The photograph would raise few eyebrows today: a gathering of bishops in full regalia at the consecration of an Episcopal bishop coadjutor* in Fond du Lac, Wisconsin. And yet the picture, taken at the turn of the last century, created a sensation within the normally staid ranks of the Episcopal Church — and not just because the group included several high-ranking observers from the Russian Orthodox and Polish National churches. No, the problem was not so much who was there but what they wore: the tall double-pointed hats called mitres and ornate ceremonial robes known as copes that were typically worn by Roman Catholic prelates. Although the image was in black and white, there is little doubt the bishops’ attire was as colorful as it was resplendent. This bunch would not have looked out of place in a Mummers parade. Small wonder that the photo quickly earned the sobriquet, “The Fond du Lac Circus.”

The photograph is believed to have been the first in which bishops of a nominally Protestant denomination appeared decked out as if for a Roman Catholic convocation. Reaction was swift among the dominant low-church elements of the Episcopal Church, which regarded the display of high-church finery as “ritual anarchy” and an unacceptable restoration of “popery.” The presiding bishop fumed that the vestments worn by the bishops at the Fond du Lac consecration had “no authority of use in the church.”

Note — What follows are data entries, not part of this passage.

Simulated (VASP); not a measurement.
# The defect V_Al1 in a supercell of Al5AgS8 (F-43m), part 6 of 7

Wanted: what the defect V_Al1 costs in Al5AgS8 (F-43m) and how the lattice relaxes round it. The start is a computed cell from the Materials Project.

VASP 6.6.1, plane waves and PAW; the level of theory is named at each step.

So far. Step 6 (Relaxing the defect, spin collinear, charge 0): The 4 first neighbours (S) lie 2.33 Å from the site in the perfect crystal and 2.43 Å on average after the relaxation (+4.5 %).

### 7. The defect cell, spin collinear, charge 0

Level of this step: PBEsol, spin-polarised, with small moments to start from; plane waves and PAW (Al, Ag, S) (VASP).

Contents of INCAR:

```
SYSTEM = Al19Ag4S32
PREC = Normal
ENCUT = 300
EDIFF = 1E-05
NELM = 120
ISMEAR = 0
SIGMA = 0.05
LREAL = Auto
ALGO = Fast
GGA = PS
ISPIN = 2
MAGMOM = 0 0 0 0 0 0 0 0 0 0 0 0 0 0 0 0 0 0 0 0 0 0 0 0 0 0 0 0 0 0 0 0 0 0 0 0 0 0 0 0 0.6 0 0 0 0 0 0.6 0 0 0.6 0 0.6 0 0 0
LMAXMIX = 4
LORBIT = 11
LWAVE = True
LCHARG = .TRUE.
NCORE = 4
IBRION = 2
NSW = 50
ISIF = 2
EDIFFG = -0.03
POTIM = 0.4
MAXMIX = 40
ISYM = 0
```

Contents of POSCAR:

Looked at from the vantage point of the 21st century, when Episcopal bishops routinely strut their stuff on ceremonial occasions, it may be hard to understand what all the fuss was about. However, the Fond du Lac controversy was the culmination of a half-century of tugging and pulling between Protestant and Anglo-Catholic factions within the Anglican Communion, of which the Episcopal Church was a part. The Protestant Reformation itself had been fought in part over the place that ritual and fancy vestments played in worship.

The Church of England had practiced an amalgam of Protestant and Catholic modes of worship since Henry VIII broke ranks with Rome in the 16th century. As the established church in Great Britain, Anglicans generally sought to achieve a happy medium, albeit not without some friction as liturgical practices had tilted one way or the other. A threatened Anglo-Catholic tilt in the wake of the Oxford Movement in mid-19th century Britain led to legislation in Parliament banning such “popish” practices as using candles, incense and bells during services and priests wearing special vestments to celebrate communion. All are now common practice – or at least tolerated -- in many Episcopal churches today.

What difference does it make if a bunch of bishops want to display their plumage on ceremonial occasions? Does God care one way or the other? In fact, the Lord has taken an active interest from the beginning in human attire. Indeed, you might say he was the world’s first haberdasher, since it was the Lord God who dressed Adam and Eve in animal skins before they were unceremoniously booted from paradise in the biblical creation story. Thereafter, it was considered bad form to parade around in the altogether.

But is it possible to be overdressed if you are serving the Lord in some formal capacity? Jesus apparently thought so. He spoke approvingly of the attire worn by John the Baptist, who got his fashion sense from Adam and Eve, dressing in animal skins. “What did you go out in the wilderness to behold?” Jesus asked the crowds. “To see a man clothed in soft raiment?· Behold, those who wear soft raiment are in kings’ houses.”· He warned of religious authorities “who like to go about in long robes, and to have salutations in the market places.”· He sent his own disciples out without food or money or even a change of clothes.

The Risen Christ is often depicted in religious art dressed in raiment befitting a bishop at the Fond du Loc Circus. But these are otherworldly visions, not the world we actually live in. As Jesus tried to explain to Pontus Pilate, “My kingdom is not of this world.” You would think that those who profess to follow in Christ’s footsteps would ask themselves, “What would Jesus wear?” The only time he wore an ornate robe in this world was when Roman soldiers dressed him in one to mock “the king of Jews.” And the only time he wore a crown, it was a crown of thorns. Had Jesus sat for a group portrait with the bishops at Fond du Lac, I am afraid he would have looked distinctly out of place.

*A bishop who assists the diocesan bishop and is in line to succeed him (or her).